Cantonese opera, also known as daai hei (great theatre), loh gu hei (theatre with percussion), Gwongdong hei (Gwongdong theatre), Gwongfu daai hei (great theatre of Guangzhou), or Gwongdong daai hei (great theatre of Guangdong), is one of 14 existing xiqu genres in China’s Guangdong Province, and one of approximately 400 xiqu genres within China.
Due in large part to increased population mobility, Cantonese opera has spread to south China as well as to those overseas communities that are predominantly from Guangdong. Although Hong Kong was a U.K. colony from the mid-19th century until 1997, because of its close geographical proximity Guangdong Chinese have always represented the city’s dominant population. At the same time, similarities between the two regions in terms of both culture and custom have enabled Cantonese opera to establish itself as one of the major cultural activities in Hong Kong since its colonisation.

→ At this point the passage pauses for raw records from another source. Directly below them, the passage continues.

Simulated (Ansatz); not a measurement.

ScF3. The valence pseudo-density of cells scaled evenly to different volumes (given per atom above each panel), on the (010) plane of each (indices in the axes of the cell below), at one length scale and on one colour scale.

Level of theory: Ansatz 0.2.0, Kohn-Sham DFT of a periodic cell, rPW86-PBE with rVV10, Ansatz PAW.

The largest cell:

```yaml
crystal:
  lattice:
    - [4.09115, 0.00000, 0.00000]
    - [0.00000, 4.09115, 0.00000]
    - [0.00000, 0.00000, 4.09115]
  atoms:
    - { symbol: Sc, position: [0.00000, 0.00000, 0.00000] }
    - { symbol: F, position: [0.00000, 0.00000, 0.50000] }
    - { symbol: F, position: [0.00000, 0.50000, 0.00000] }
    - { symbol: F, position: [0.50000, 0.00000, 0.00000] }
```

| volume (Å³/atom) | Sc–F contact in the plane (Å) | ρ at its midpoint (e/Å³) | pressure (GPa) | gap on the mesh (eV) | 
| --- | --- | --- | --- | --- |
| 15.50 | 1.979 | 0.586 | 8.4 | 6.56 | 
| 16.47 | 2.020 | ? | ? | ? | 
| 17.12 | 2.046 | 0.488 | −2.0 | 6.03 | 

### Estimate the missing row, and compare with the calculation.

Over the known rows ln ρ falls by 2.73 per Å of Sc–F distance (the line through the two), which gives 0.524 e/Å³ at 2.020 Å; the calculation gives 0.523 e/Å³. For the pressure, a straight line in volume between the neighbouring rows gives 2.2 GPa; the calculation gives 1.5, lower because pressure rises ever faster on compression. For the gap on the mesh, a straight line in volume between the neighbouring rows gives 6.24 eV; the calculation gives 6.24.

Based on the literature, two major performing contexts of Cantonese opera existed in the 19th century: ritual performance and theatre performance. Ritual performances were organized by local villages for the purposes of celebrating birthdays of gods, festivals and other rituals. The performance venue was a temporarily built theatre of bamboo and iron sheets. Ritual performances have a long history in Hong Kong’s rural and urban areas; they are regarded as important folk rites. On the other hand, theatre performances only appeared when such buildings were established in urban areas in the second half of the 19th century. Compared with ritual performances, theatre performances are relatively stable events in terms of their popularity, attracting a consistently high audience. Since funding mainly relies on ticketing, theatre performances tend to be highly commercial and entertaining in nature. This can perhaps be said to reflect the contemporary development of Hong Kong as a business-driven city.
The 1920s and 1930s represented the climax of Cantonese opera development in Hong Kong. The Cantonese dialect holistically substituted the previous Jungchau dialect, while many new plays were written. Numerous great troupes performed in south China. Eminent artists, such as Sit Kok Sin and Ma Si Jang, competed with each other on stage. All in all, this was the Golden Age of Cantonese opera in Hong Kong.
Another critical era for Cantonese opera was the 1950s. Following the changing political system in China, Hong Kong and the mainland developed their own unique styles. Hong Kong initiated many creations of its own. Among the more commercial examples were Cantonese opera movies and records that enjoyed extensive circulation during this period, to the point that they became highly representative of Hong Kong culture. Developments such as these have continuously influenced the history of Cantonese opera.